What is the Moment of Inertia of a Cone about its Longitudinal Axis?

[c0der]

Homework Statement

Find the moment of inertia of a solid cone about its longitudinal axis (z-axis)

The cone: x^2+y^2<=z^2, 0<=z<=h

I_z = \int\int\int_T(x^2+y^2)dxdydz

Homework Equations

Representing the cone in cylindrical coords:

x=zcos\theta
y=zsin\theta
z=z

The Attempt at a Solution

The integral in cylindrical coords is:

I_z = \int_0^h \int_0^{2\pi} \int_0^z (z^2)rdrd\theta dz

Evaluating the triple integral gives:
\pi h^5/5

But the answer in the book is:
\pi h^5/10

I don't see what I did wrong

 

[LCKurtz]

Homework Statement

Find the moment of inertia of a solid cone about its longitudinal axis (z-axis)

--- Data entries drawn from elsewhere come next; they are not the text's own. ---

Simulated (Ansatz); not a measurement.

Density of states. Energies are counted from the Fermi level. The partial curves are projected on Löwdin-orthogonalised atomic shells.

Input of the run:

The cone: x^2+y^2<=z^2, 0<=z<=h

I_z = \int\int\int_T(x^2+y^2)dxdydz

Homework Equations

Representing the cone in cylindrical coords:

x=zcos\theta
y=zsin\theta
z=z

The Attempt at a Solution

The integral in cylindrical coords is:

I_z = \int_0^h \int_0^{2\pi} \int_0^z (z^2)rdrd\theta dz

The moment arm for the second moment from the z axis is $r^2$, not $z^2$.

Evaluating the triple integral gives:
\pi h^5/5

But the answer in the book is:
\pi h^5/10

I don't see what I did wrong

 

[c0der]

I see:

x=rcos\theta, y=rsin\theta where 0<=r<=z

Thanks a lot